AndrewMurphy SSCertifiable Points: 5586 More actions · Answer 4

I think you're going the wrong direction....i think an easier solution would be to start at the other end....test for the presence of 1 record "given all conditions applied"....and if no records found...remove 1 criteria and start again...eventually you will arrive at the required matching record.....if you end up matching a record because 5 conditions are true....even though the 1st 3 conditions would have been sufficient to get a match....it won't influence the result...you will still find the same matching record.
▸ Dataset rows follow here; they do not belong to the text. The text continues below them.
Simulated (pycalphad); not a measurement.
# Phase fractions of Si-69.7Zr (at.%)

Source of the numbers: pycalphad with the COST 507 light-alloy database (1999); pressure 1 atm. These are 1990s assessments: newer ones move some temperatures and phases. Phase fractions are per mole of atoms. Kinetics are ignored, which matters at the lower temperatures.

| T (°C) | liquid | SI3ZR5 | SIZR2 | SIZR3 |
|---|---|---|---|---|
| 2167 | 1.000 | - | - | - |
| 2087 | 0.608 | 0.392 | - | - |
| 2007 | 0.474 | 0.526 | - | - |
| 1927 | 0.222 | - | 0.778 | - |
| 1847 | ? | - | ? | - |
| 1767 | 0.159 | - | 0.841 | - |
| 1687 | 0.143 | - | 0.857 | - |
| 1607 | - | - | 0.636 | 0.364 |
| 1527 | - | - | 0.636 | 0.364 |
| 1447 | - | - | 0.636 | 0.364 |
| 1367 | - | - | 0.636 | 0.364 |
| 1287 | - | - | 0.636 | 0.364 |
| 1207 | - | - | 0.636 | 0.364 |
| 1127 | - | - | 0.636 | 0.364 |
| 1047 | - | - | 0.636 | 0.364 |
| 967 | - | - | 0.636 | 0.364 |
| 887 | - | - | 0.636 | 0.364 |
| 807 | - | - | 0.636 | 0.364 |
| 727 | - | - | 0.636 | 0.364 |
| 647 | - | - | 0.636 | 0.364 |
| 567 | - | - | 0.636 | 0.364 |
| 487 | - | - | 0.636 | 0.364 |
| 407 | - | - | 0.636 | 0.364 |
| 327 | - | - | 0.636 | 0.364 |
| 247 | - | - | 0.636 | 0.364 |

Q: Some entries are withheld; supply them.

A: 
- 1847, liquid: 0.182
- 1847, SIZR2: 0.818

David Burrows SSC Guru Points: 65142 More actions · Answer 5

Firstly I would remove the subqueries from the while statements and do them once at the beginning, ie

declare @maxdataid int, @maxruleid int

select @maxdataid = isnull(max([id]),0) from newdata

select @maxruleid = isnull(max([id]),0) from rules

then

while @newdataid <= @maxdataid

...

while @ruleid <= @maxruleid

...

Secondly replace the following

set @ruleid = 2

BREAK

with

set @ruleid = @maxruleid + 1

set @newdataid = @maxdataid + 1

to end the loops

Far away is close at hand in the images of elsewhere.
Anon.

Ian Tullie SSC Journeyman Points: 90 More actions · Answer 6

Thanks for everyones input - I got it working by my original method, posted here if anyone's interested. It took a long time to run (6 hours on a decent server, against a large dataset) but got there in the end.

declare @newdataid as int

declare @ruleid as int

declare @criteria as varchar (4000)

declare @sql as nvarchar (4000)

declare @updatesql as nvarchar(4000)

declare @result as int

declare @match as varchar(20)

declare @capcode as varchar(20)

declare @valuedate as varchar(20)

declare @currentcriteria as varchar(200)

declare @manufacturer as varchar(2)

declare @newprice as int

declare @fueltype as varchar(1)

declare @body as varchar(1)

declare @doors as int

declare @engine as int

declare @transmission as varchar(1)

declare @fueldelivery as varchar(1)

declare @trim as varchar(3)

declare @rule12sql as nvarchar(4000)

declare @min-2 as int

declare @max-2 as int

set @newdataid = 1

set @ruleid = 2

set @criteria = 'valuedate = @valuedate and manufacturer = @manufacturer'

while @newdataid <(select max([id]) from newdatatomatch)+1

begin

set @capcode = (select capcode from newdatatomatch where [id] = @newdataid)

set @valuedate = (select valuedate from newdatatomatch where [id] = @newdataid)

set @manufacturer = (select manufacturer from newdatatomatch where [id] = @newdataid)

set @newprice = (select newprice from newdatatomatch where [id] = @newdataid)

set @fueltype = (select fueltype from newdatatomatch where [id]=@newdataid)

set @body = (select body from newdatatomatch where [id]=@newdataid)

set @doors = (select doors from newdatatomatch where [id]=@newdataid)

set @engine = (select engine from newdatatomatch where [id]=@newdataid)

set @transmission = (select transmission from newdatatomatch where [id]=@newdataid)

set @fueldelivery = (select fueldelivery from newdatatomatch where [id]=@newdataid)

set @trim = (select trim from newdatatomatch where [id]=@newdataid)